How many weeks am I entitled to for maternity and parental leave?
You are entitled to up to 50 paid weeks, 21 of these at approximately 89% of salary, 4 weeks at 70% of salary, and 25 weeks at 55% of salary. There are also various extensions that go beyond 50 weeks, buth without pay.
For more information, please see the QPAT Parental Rights Booklet.
I heard that you get money if you have a student teacher. Exactly how much do you receive?
A cooperating or assisting teacher receives approximately $500 for each student teacher.
What happens to these funds?
They are paid to the teacher.
I'm a new teacher and I heard there were funds available for conferences. Is this true?
Yes, it's definitely true. The Professional Improvement Committee (PIC) approves requests for funds for professional development, i.e., to attend conferences related to your assignment.
Who is eligible to apply for funds?
Any teacher under contract (full-time, part-time or substitute), as well as hourly-paid teachers in adult education or vocational training who have an assignment of at least 150 hours per semester.
Is there a maximum per year?
Yes. The maximum amount a teacher may be granted is $1,300 per year.
Does PIC pay for courses?
Yes. PIC pays $250 per every three-credit course. You must send in an official transcript from the University in order to be reimbursed.

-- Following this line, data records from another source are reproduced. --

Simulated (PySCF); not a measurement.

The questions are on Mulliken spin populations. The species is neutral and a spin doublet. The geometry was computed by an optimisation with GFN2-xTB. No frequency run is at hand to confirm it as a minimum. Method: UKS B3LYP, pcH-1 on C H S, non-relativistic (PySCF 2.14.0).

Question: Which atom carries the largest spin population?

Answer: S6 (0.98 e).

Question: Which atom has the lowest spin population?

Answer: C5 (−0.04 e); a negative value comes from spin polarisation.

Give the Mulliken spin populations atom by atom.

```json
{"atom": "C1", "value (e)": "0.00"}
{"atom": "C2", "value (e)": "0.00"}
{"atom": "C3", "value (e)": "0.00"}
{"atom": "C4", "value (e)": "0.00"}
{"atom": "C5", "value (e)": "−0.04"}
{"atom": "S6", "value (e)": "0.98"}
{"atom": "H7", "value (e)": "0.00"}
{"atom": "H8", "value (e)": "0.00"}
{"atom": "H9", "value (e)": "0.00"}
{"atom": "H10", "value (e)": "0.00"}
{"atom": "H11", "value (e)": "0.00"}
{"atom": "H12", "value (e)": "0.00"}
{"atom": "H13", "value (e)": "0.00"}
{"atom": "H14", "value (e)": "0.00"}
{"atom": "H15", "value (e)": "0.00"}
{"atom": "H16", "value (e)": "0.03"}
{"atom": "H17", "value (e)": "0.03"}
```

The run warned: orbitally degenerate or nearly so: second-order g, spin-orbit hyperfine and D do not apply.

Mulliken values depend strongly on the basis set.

When do I obtain my tenure?
You get tenure when you have completed two full years of service with the Board under regular contract. A regular contract is a contract that is tacitly renewable. (The contact says "Fulltime" at the top of it and is followed by a regular contract explanation letter.) If, in that second year, you have not been non-reengaged by the School Board by June 1st, you can break out the champagne!